Anne Boleyn – The Executioner is Sharpening His Blade
By Mark Holinshed
Princes Elizabeth's Future Under Negotiation
At the beginning of August in 1535 Anne Boleyn and the great royal entourage that was the royal progress, after a month of slow-moving travel from London, was in Gloucestershire.
She had less than a year to live. Those that surrounded her would see to that. This journey to the west of England had been devised, with malice, to seal her fate.
The Boleyns, Thomas Cromwell the Seymours and most of England had wanted to end clerical influence in England. They had no great ideological aspirations at that time, a redefinition of religious doctrine, for a while, would wait. They did, however, want to be rid of the influence of the church in matters of government, which for two decades had been embodied in the form of Cardinal Legate Thomas Wolsey – and in 1529 they succeeded, when he fell from power.
Years before, Wolsey had used Anne Boleyn to help secure an alliance with France against Charles, Holy Roman Emperor and King of Spain. Ten summers had passed since the alliance with the French known as the Treaty of the More, in that time, England had legislated against the clerics and broken with papal control from Rome. Anne was now politically obsolete and of no further use to England or France. A new regime was scheming to take over.

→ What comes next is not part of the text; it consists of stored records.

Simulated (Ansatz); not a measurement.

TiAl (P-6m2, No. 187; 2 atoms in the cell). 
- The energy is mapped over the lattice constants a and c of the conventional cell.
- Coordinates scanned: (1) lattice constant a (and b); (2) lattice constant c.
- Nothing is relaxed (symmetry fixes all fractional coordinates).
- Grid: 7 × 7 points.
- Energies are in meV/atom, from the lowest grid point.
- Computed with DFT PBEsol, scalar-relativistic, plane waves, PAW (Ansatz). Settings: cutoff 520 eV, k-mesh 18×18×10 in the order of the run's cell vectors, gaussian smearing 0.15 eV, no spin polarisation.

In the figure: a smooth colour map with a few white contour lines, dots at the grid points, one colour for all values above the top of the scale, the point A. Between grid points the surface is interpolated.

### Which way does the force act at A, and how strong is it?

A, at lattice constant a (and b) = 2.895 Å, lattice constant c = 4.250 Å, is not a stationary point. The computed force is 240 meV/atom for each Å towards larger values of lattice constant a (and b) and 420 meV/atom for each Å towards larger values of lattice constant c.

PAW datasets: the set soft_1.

The Boleyns had tried to stave off the changes. At the end of 1534 and into the spring of 1535 Anne’s faction had mounted a brave attempt to put a marriage proposal together which would have seen the baby Princess Elizabeth (the future Elizabeth I) marry the Dauphin of France. For Anne however, the negotiations were excruciatingly protracted, and they went badly for the Boleyns had lost all the influence they once carried, and neither the French or the rising Cromwell- Seymour faction wanted an alliance. She had tried to bring her French mentor Marguerite de Angoulême and ‘other ladies’ to help, but nothing came of that whim.
By February Anne was in a fight for survival and the French diplomat Palamedes Gontier reported.
"...in more grief and trouble than before her marriage"
“In the afternoon Cromwell took him to the Queen, to whom he delivered the Admiral's [one of the Great Officers of the Crown of France] letters and charge. She complained of his long delay, which had caused her husband many doubts. She said the Admiral must think of applying some remedy, and act towards the King so that she may not be ruined and lost, for she sees herself very near that, and in more grief and trouble than before her marriage. She charged him to beg the Admiral to consider her affairs, of which she could not speak as fully as she wished, on account of her fears, and the eyes which were looking at her, her husband's and the lords' present. She said she could not write, nor see him again, nor stay longer. She then left him, the King going to the next room, where the dance was beginning without the said Lady going thither.
" ...she is not at her ease on account of the doubts and suspicions of the King"
“As far as he can judge, she is not at her ease on account of the doubts and suspicions of the King, which he has mentioned before.”
By June the Negotiations had Altogether Failed
Eustace Chapuys, the Imperial ambassador, reported that Anne’s brother had confided in her before he went to see the king, he knew that if she were deposed he would be dragged down with her. "After the two first communications between the deputies of these two Kings, lord Rochford left Calais, and arrived here on the 25th ult. Before speaking to the King he went to the Lady, his sister, and conversed with her a long time.
He could not have brought back from Calais anything agreeable to himself; for, as I am told by the Grand Esquire, both then and several times since she has been in a bad humour and said a thousand shameful words of the king of France, and generally of the whole nation." The Cromwell – Seymour faction was opposed to any French influence in England, and Cromwell himself scuppered any hope of a Boleyn union with French royalty.
Again, in June 1535, as the itinerary for the royal progress was finalised, Chapuys reported. “…three days ago, they [Anne and Cromwell] had had words together, and that she had said she would like to see his head cut off, but he had such confidence in the King, his master, that he thought she could do nothing to him.” In Gloucestershire where the Cotswold Hills overlook the valley of the River Severn, for Anne Boleyn, these were hostile lands, where the ancestors that she claimed, had fought the ancestors of Cromwell and Seymour during the Anarchy, the nineteen-year war when Christ and his saints slept.
Next on the itinerary – even worse – for Anne was William Tyndale country.
In Calais her executioner checked his diary, he was available for the following May.